I go a little farther. I figure an attentive spammer might figure out that if I use amazon@johnsmith.net to sign up for Amazon, I may have exactly the scheme where *@johnsmith.net will work, so they can just add that to the spam list as a wildcard and pick a new address every time. So instead, I use john101@johnsmith.net, john102, john103, etc, to try and obscure my strategy and prolong the life of the domain forwarding.




Hard truth is you're not worth enough for a spammer to look for that pattern, it's a numbers game and you're just making it harder on yourself.

Also unless you're keeping a lookup table you're losing a great benefit of the wildcard. You can, and I have caught a few places, tell when a company sells your email. If I get an email from company XYZ to my email abc@example.com I know exactly who sold my email and to whom.


I agree that I'm probably not worth the effort, but if this kind of domain wildcard strategy were to become more popular it is entirely feasible for a rudimentary machine learning algorithm to detect its use.

> unless you're keeping a lookup table you're losing a great benefit of the wildcard

That's true, I don't keep a lookup table per se, though I do have a deleted items folder that I could look back in. I'm not sure what I would do, though, if I knew what particular company sold my email address? Send them a nastygram they will just ignore? I just block the address and move on.


I think a typical spammer doesn't care much about such users, but if given given a choice they would rather avoid such users.

AFAIU, most buld spam is targeted on gullible or vulnerable people. The spam is often terrible on purpose.

Sophisticated or targeted attacks are a different category and they may be a good reason to prefer something non-guessable.


I just have a entire domain for the purposes of spam. Anything sent to there ends up in my bulk folder. I use amazon@domain.com so I can tell who sells my email or gets hacked. Never noticed someone trying to send a email to any addresses I haven't previously used.


> Never noticed someone trying to send a email to any addresses I haven't previously used.

At least a few years ago, I noticed a lot of spam to <random first name>@<my domain> -- i.e., completely made-up addresses that I had never used. Since messages sent to those addresses were guaranteed to be spam, I started treating them as free training data for the spam filter.

I don't know if this still happens, though, because I haven't looked.


This is currently happening to my email domain. Gets rejected as it doesn't have a valid hash (recipient name), but the logfiles are full of <3 letters>@mydomain.com and <english_word>@mydomain.com rejections.


Yeah, this is an age-old issue -- in the early 00s, my mom got a domain and used the email <first_initial>@<domain>.com. She gave up battling the deluge of spam after about a year. We looked through the logs, and saw that her next choice of handle was also getting tons of spam, too, because it was also short.
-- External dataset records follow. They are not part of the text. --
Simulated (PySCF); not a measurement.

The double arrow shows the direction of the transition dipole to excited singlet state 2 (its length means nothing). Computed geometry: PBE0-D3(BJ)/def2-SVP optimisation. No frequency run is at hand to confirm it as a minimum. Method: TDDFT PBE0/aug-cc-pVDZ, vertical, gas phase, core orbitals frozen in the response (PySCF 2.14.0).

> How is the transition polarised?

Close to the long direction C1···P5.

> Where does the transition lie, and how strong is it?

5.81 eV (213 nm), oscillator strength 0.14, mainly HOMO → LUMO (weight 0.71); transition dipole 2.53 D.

I do the same thing. I use whatever@domain.email. The addresses are temporary if I want them to be and I can automatically lock the senders to a list that is either automatically learned after x days or manually curated. I've seen some 'marketing' mail get filtered but no hacks yet.


I’ve got amazon@domain.com email for my domain and I’ve never created such an account, much less given it out. Without some uniqueness in the username, I’m not sure you can tell a company sold or lost your data.


Spamming is a numbers game. I kinda doubt enough people are using this scheme to make figuring this out worthwhile for a spammer.


I've wondered about this with big companies like Facebook, Google, Amazon, etc. as well as behind-the-scenes spyware/ad firms who are all probably very interested in linking my identity across user accounts, email addresses, device fingerprints, etc. I've hoped that there aren't enough people doing it (yet) for these orgs to find it worth the effort.


There very much are companies doing this and selling it as a service...here's an API that you can query with a piece of contact information to retrieve all sorts of additional information, including hashes of alternate email addresses, mobile device ids, social media profiles, and plenty of other stuff: https://platform.fullcontact.com/docs/apis/enrich/person-ins...


At a certain point -- probably the moment it becomes a business unto itself -- this kind of data collection should be subject to all the same rules we've come up with for credit bureaus. It should be a legal requirement that I can get the entire profile they have built for me.


I was wondering specifically if they have special cases to identify such "personal" email domains and use them for record linkage.

It seems like an obvious thing to try, but maybe not worth the effort of implementing it, given the high risk of false positives and the low % of people who actually do stuff like this (not to mention they're probably not people who click on ads anyway).


Given the sheer amount of money involved, I believe it is likely that there are players in the market who are far more capable than we give them credit for.


I kinda imagine that spammer go for low hanging fruit. So spammers won’t bother with defeating a catchall domain forwarding, as it’s unlikely to give them returns. Although a motivated attacker might decide to try to send interesting phishing.


What do you use for email hosting? Ive tried to do something similar but most places have a limit for email addresses even with paid plans.


Fastmail does not seem to have any limit listed. I have not tested any extreme case since I just use a wildcard.